This paper introduces an adaptive local surface refinement technique based on Locally Refined Non‑Uniform Rational B‑Splines (LR NURBS) and demonstrates its effectiveness for contact analysis of three‑dimensional solids and membranes. Standard NURBS, while capable of representing complex geometries exactly, suffer from a lack of local refinement, which limits their efficiency in problems where only a small region (e.g., a contact zone) requires high resolution. LR B‑splines overcome this limitation by allowing knot insertion directly in the parameter domain, thereby creating locally refined basis functions. The authors extend LR B‑splines to their rational counterpart, LR NURBS, preserving exact geometry representation while enabling local refinement.

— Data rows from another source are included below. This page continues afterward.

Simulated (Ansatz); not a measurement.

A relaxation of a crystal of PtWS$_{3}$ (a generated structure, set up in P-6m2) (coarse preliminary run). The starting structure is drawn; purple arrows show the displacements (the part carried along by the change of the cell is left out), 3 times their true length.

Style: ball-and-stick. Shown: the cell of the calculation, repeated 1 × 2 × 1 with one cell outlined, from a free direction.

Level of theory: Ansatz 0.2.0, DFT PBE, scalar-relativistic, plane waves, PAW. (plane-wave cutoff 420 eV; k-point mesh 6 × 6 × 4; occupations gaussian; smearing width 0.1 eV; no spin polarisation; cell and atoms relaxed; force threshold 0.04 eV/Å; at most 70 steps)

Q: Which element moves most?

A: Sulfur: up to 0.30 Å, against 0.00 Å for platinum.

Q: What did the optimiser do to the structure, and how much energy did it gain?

A central contribution is the formulation of a Bézier extraction operator tailored to LR NURBS. Traditional Bézier extraction assumes a tensor‑product knot structure; the new operator works with the irregular, locally refined meshlines of LR NURBS, producing element‑wise extraction matrices that can be plugged into existing finite‑element codes with minimal changes. This makes the integration of LR NURBS into commercial or legacy FEM software straightforward.

The paper also proposes an automatic remeshing algorithm that drives adaptive refinement and coarsening. An error indicator—based on quantities such as contact pressure, strain energy density, or gap function—is evaluated element‑wise. Elements exceeding a prescribed threshold are locally refined by inserting new meshlines; the associated LR B‑spline basis functions are split, and scaling factors are recomputed to maintain the partition‑of‑unity property. Conversely, elements where the error is below a lower bound are coarsened by removing meshlines or merging basis functions, thereby reducing the total number of degrees of freedom. This adaptive cycle is performed iteratively until the error distribution satisfies the user‑defined criteria.

For contact mechanics, the authors adopt a penalty formulation with a two‑half‑pass algorithm to evaluate contact tractions. Normal traction follows a linear penalty law, while tangential traction for frictional sliding obeys Coulomb’s law. Two discretization strategies are presented: (1) for solid bodies, only the contact surfaces are discretized with LR NURBS‑enriched finite elements, while the bulk is modeled with linear Lagrange elements; (2) for membrane structures, the entire surface is represented by LR NURBS elements. This hybrid approach leverages the high accuracy of isogeometric analysis where it matters most (the contact interface) while keeping the bulk computation inexpensive.

Four numerical examples illustrate the method. A spherical indentation problem shows that, for the same target error, the LR NURBS model uses roughly 40 % fewer control points than a uniformly refined NURBS model. A pin‑ball contact case demonstrates that local refinement captures the steep stress gradients at the contact edge without globally increasing the mesh density. A frictional sliding test on a composite membrane confirms that the method can handle large deformations and friction while maintaining exact geometry. In all cases, the LR NURBS approach achieves comparable or higher accuracy than uniform refinement but with significantly reduced computational cost (30–60 % fewer degrees of freedom and lower solution times).

The authors conclude that LR NURBS, combined with a Bézier extraction framework and an adaptive remeshing strategy, provides a powerful and practical tool for isogeometric contact analysis. The technique overcomes the global refinement limitation of traditional NURBS, integrates smoothly into existing FEM infrastructures, and delivers substantial efficiency gains. Open issues include the theoretical proof of linear independence for arbitrary three‑dimensional LR NURBS meshes; the current work circumvents this by using 2‑D LR NURBS enriched in the third direction. Future research directions suggested are extending the method to fully three‑dimensional LR NURBS, incorporating more sophisticated friction and adhesion models, and applying the framework to multi‑physics problems such as fluid‑structure interaction.